The meeting Irish organized at the Hotel Commodore took place nine months after the Japanese surrender aboard the U.S.S. Missouri officially ended World War II. Veterans were streaming home—245,000 a month from the navy alone—in search of work and diversion. At the time, baseball was the sport that mesmerized Americans. Stadium crowds had more than doubled since the beginning of World War II; the Yankees were drawing more than two million home spectators a season. But Ned Irish had made college basketball a large draw, and Max Kase, sports editor of the Journal-American, the largest afternoon newspaper in New York, had become convinced that professional basketball could prove just as successful. Kase had talked to the owners of several large arenas about starting a professional league. The Depression and the war had created a long stretch of lean years for the arena owners. With the war over, attendance was rising, but the no-strike agreements made by labor unions during the war were also over, and strikes were breaking out around the country; just the previous month, Harry Truman had signed an executive order seizing the railroads when a strike by rail workers threatened to cripple the country. The unions that had contracts with the arenas were demanding substantial raises, and Max Kase had argued that a professional basketball league could provide a new source of revenue to the arena owners without incurring a substantial new investment.

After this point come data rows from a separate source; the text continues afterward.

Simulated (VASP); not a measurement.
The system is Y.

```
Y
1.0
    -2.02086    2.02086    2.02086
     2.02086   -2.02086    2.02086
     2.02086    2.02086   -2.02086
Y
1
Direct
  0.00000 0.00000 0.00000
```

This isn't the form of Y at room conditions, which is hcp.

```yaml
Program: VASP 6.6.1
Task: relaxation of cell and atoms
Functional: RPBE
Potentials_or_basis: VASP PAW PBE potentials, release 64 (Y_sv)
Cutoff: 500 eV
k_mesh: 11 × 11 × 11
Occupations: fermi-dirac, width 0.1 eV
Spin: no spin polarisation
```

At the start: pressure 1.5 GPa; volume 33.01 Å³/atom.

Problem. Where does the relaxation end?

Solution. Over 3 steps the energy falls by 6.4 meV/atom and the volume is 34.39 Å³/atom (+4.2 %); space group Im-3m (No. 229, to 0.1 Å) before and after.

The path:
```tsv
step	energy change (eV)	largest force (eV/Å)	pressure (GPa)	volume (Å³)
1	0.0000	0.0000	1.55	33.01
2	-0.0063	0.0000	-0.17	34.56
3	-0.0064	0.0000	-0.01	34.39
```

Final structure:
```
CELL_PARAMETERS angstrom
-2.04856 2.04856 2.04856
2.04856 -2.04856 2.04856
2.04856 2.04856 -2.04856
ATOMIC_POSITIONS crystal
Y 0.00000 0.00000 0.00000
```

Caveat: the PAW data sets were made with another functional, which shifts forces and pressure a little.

The country’s first pro league, the American Basketball League, had been started in 1925, during the first great American sports explosion, with teams such as the New York Gothams and the Original Celtics, but it folded in the early years of the Depression. In 1937 the National Basketball League was formed, primarily in the Midwest, where companies such as Firestone and Goodyear and General Electric sponsored teams in their hometowns of Akron and Fort Wayne. The league, organized by promoters, limped along for years, but it lacked facilities and sports editors generally ignored it, and as a result it never developed much of a following.
The men meeting at the Hotel Commodore, by contrast, were arena owners, with connections to sports editors due to the hockey teams most of them owned and the horse shows, bicycle races, and boxing matches they booked. Their arenas were much larger than the ones in which the National Basketball League played, and since they were in bigger cities than the cities that were home to the NBL teams, they had the opportunity of drawing larger crowds. It seemed all upside. Max Kase had hoped to start the New York franchise himself and rent out Madison Square Garden, but Irish informed him that the Garden Corporation would need to own the team, and Kase had to be satisfied with a cash payment of several thousand dollars for his efforts to found the league. At the meeting, the owners drew up bylaws and established rules for the Basketball Association of America (BAA), named a commissioner, and created charter franchises in eleven cities.
When Red Auerbach read about the formation of the BAA, he thought it might actually work. The audience was there. After all, really good college players attracted passionate followings. But once they graduated there was no real league for them and so they vanished. Pro basketball for the previous twenty-odd years had been pretty lame, in Auerbach’s view, but that was because it had been handled badly: bush teams playing in bush towns in a bush league. Handled correctly, it had genuine potential.
Auerbach’s wife had just had a baby, but he was, at twenty-eight, still young. He could play it safe and remain a high school coach for the rest of his life, or he could take a gamble, try to get in on this new league at its launch, and see where—and how far—it would take him. Auerbach’s father, who’d left Minsk at the age of thirteen and arrived in New York unable to speak English, was a man who understood that it was impossible to get ahead in the world without taking a chance, and so was his son. Despite the fact that he’d never played professional ball, coached a college team, or developed any sort of national reputation as a college player, Auerbach approached Mike Uline, the owner of the Washington Arena and one of the men at the meeting at the Hotel Commodore, and proposed himself as the coach for Uline’s new team, the Washington Capitols.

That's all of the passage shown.